I'm using a hash of IP + User Agent as a unique identifier for every user that visits a website. This is a simple scheme with a pretty clear pitfall: identifier collisions. Multiple individuals browse the internet with the same IP + user agent combination. Unique users identified by the same hash will be recognized as a single user. I want to know how frequently this identifier error will be made.
To calculate the frequency, I've created a two-step funnel that should theoretically convert at zero percent: publish.click
> signup.complete
. (Users have to signup before they publish.) Running this funnel for 1 day gives me a conversion rate of 0.37%. That figure is, I figured, my unique identifier collision probability for that funnel. Looking at the raw data (a table about 10,000 rows long), I confirmed this hypothesis. 37 signups were completed by new users identified by the same hash as old users who completed publish.click
during the funnel period (1 day). (I know this because hashes matched up across the funnel, while UIDs, which are assigned at signup, did not.)
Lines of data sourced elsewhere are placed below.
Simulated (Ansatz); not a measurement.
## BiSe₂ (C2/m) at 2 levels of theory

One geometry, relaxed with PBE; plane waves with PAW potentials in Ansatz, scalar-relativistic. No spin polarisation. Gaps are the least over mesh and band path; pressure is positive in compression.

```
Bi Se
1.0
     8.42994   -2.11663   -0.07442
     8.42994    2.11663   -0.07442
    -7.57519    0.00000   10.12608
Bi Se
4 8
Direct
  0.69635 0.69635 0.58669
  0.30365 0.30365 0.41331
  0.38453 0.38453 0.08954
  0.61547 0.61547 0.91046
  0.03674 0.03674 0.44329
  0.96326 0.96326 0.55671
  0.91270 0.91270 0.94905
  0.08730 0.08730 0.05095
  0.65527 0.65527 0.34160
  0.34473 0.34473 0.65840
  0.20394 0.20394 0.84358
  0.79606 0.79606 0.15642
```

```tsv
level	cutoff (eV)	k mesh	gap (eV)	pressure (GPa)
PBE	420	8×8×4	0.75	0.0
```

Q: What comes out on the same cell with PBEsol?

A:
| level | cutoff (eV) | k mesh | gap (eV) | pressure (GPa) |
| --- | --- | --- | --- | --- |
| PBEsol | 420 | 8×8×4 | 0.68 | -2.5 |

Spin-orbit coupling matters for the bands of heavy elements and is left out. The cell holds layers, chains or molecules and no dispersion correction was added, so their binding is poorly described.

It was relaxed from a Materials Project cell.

I thought I had it all figured out...
But then I ran the funnel for 1 week, and the conversion rate increased to 0.78%. For 5 months, the conversion rate jumped to 1.71%.
What could be at play here? Why is my conversion (collision) rate increasing with widening experiment period?
I think it may have something to do with the fact that unique users typically only fire signup.complete
once, while they may fire publish.click
multiple times over the course of a period. I'm struggling however to put this hypothesis into words.
Any help would be appreciated.